Reputation: 7989
I am on the lookout for two R functions that would perform the following string rearrangements: (1) place the parts following a ", " in a string at the start of a string, e.g.
name="2,6-Octadien-1-ol, 3,7-dimethyl-, (E)-"
should yield
"(E)-3,7-dimethyl-2,6-Octadien-1-ol"
(note that there could be any number of ", " in a string, or none at all, and that the parts after the ", " should be placed at the start of the string successively, starting from the end of the string. What would be the most efficient way of achieving this in R (without using loops etc)?

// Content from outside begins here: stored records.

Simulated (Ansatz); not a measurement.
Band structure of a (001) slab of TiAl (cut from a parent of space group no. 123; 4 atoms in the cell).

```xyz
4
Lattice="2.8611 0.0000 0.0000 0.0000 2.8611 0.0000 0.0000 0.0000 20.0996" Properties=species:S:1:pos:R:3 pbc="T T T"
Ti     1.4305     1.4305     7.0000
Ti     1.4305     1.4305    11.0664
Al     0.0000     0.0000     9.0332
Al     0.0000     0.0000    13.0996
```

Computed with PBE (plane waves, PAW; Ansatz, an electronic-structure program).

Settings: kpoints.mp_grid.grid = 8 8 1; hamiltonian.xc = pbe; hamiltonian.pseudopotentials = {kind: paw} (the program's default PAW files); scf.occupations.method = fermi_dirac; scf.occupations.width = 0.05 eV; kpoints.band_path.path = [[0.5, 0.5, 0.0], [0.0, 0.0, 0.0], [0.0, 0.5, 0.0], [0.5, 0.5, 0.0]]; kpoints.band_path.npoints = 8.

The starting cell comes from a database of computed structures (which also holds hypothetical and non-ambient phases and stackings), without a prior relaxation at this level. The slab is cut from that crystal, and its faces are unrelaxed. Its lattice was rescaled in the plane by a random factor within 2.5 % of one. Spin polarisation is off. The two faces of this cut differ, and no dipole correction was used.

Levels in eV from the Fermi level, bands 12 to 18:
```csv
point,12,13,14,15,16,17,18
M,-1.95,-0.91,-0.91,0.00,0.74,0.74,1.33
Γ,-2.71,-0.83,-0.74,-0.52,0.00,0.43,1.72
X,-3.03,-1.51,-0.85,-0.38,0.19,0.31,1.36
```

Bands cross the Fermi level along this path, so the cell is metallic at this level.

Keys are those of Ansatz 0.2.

(2) place the parts between "<" and ">" at the start of a string and remove any ", ". E.g.
name="Pyrazine <2-acetyl-, 3-ethyl->"
should yield
"2-acetyl-3-ethyl-Pyrazine"
(this is a simpler gsub problem, right?) The part between the "<" and ">" could be in any place in the string though. E.g.
name="Cyclohexanol <4-tertbutyl-> acetate"
should yield
"4-tertbutyl-Cyclohexanol acetate"
Any thoughts would be welcome!
cheers, Tom
Upvotes: 0
Views: 173
Reputation: 81703
For the first problem:
name <- c("2,6-Octadien-1-ol, 3,7-dimethyl-, (E)-",
"2,6-Octadien-1-ol,3,7-dimethyl-,(E)-")
sapply(strsplit(name, "(?<!\\d), ?", perl = TRUE), function(x)
paste(rev(x), collapse = ""))
# [1] "(E)-3,7-dimethyl-2,6-Octadien-1-ol" "(E)-3,7-dimethyl-2,6-Octadien-1-ol"
For the second problem:
name <- c("Pyrazine <2-acetyl-, 3-ethyl->",
"Cyclohexanol <4-tertbutyl-> acetate")
inside <- gsub(", ", "", sub("^.*<(.+)>.*$", "\\1", name))
outside <- sub("^(.*) <.*>(.*)$" , "\\1\\2", name)
paste0(inside, outside)
# [1] "2-acetyl-3-ethyl-Pyrazine" "4-tertbutyl-Cyclohexanol acetate"
Upvotes: 1